As you already know scales and chords (at least the simpler chords) I would tend to begin from there. Let your initial vocabulary be the scales and chords you are familiar with. The big trick is to start playing them in non-standard ways. Most people only play scales in one or two ways - that's a good restriction to get rid of. Start from a position of freedom and work towards one of discipline, not the other way around otherwise you'll never get started.  

For instance you might play any figures at all (if they sound nice to you so much the better) provided they are within say, a C minor harmonic scale. Gradually get both hands going playing little single note figures which make a pleasing counterpoint, right hand against left - any rhythm, any sequence, keeping the very free rule that everything lies within C minor.
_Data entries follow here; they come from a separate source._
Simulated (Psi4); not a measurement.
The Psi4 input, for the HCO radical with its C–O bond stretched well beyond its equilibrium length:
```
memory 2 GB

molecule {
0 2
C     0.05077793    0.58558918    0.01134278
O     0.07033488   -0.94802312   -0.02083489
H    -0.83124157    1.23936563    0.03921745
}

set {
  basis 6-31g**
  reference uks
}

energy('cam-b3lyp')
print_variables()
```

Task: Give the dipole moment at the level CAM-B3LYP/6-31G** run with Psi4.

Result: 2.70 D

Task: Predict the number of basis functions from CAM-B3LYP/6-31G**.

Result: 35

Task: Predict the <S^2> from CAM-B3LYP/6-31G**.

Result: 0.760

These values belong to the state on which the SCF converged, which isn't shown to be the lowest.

Short motifs are easier and more versatile building blocks than long melodic strands. Once you've done it in one key, do it in the others, around the key circle. Don't try to repeat figures precisely at different pitches - not necessary - inexact repetitions are more interesting musically anyway.

That's just one way - certainly not the only way - you could start. It is quite unlike learning and playing pieces and is much closer to composing. It is a lifelong, continuously developing activity which reflects your whole psyche; you never stop growing with it. But neither do I feel can it be properly described as rapid composition , although I have seen this definition.

Your best bet is, of course, to learn under the guidance of a good teacher. Although rare, these people do exist, perhaps more commonly within the jazz field than the classical, although there is nothing untoward about improvising in a classical style. The trouble is usually that most who can do it cannot be bothered teaching it and most people who teach cannot do it, especially in the classical field.

Some retired jazz pianists, provided they have a classical technique, are very good. Try to find one.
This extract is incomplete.